HAGUE-The Lake George Association is moving forward with a long-term effort to remove several deltas on the lake. The LGA is examining alternative methods for dredging deltas located at the mouths of three major brooks on the west side of the lake - Finkle, Hague and Indian. The LGA has spent years examining these watersheds and working on upland projects on these brooks.

"With any project of this magnitude a number of partners and steps are required," said Walt Lender, executive director of the Lake George Association. "This week we completed the public comment period for the development of the scope of a Supplemental Environmental Impact Statement. Essentially, this is the first round of opportunity for public input on the general scope of the proposal. Next we will complete a draft detailing exactly how and what we propose to do, and the public will have a longer period to comment on that - usually a minimum of 30 days."
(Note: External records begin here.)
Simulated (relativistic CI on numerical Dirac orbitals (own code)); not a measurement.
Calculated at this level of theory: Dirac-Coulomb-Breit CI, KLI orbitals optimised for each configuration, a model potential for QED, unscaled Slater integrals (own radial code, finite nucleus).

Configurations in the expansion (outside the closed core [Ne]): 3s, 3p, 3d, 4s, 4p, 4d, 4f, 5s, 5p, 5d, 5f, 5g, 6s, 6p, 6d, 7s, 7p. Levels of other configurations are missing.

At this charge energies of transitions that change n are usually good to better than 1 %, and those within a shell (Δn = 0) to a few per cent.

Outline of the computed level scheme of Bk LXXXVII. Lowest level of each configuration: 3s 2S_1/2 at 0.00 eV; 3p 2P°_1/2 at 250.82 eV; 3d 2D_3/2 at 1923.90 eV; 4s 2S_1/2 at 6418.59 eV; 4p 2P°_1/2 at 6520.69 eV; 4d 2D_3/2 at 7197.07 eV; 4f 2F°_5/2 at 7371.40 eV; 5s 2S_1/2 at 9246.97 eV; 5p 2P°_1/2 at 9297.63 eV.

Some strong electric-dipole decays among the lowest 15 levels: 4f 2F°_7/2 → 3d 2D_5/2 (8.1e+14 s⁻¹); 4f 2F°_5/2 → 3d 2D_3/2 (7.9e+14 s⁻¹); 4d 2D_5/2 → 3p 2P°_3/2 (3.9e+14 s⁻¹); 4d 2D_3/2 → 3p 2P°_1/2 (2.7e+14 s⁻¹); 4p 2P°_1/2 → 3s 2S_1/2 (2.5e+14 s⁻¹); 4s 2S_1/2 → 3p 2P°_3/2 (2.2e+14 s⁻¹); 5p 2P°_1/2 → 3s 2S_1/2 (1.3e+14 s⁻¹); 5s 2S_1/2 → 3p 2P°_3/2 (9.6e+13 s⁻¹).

The Department of Environmental Conservation, in accordance with the State Environmental Quality Review Act (SEQRA) requires impact statements to be prepared and presented to the public for comment before a project like this can be implemented. The original environmental impact statement, covering all deltas on the lake, was approved back in 2004 by the Lake George Park Commission. In this statement only two methods of removing the sediment in the deltas were discussed - conventional mechanical removal from a barge and hydraulic removal. Preparation of a supplemental impact statement to this original statement became necessary because now the LGA would like to examine alternative methods for dredging. The supplemental statement will also address the environmental impact of these methods.

"We want to arrive at a definitive solution for removal of these deltas, one that we all can live with and one that is vetted through an open public process," said Randy Rath, LGA's project manager. "The deltas are certainly a result of damage caused by human interaction with the watershed, and it is up to us to reverse this damage. We just need to agree on what the best, most environmentally appropriate method will be."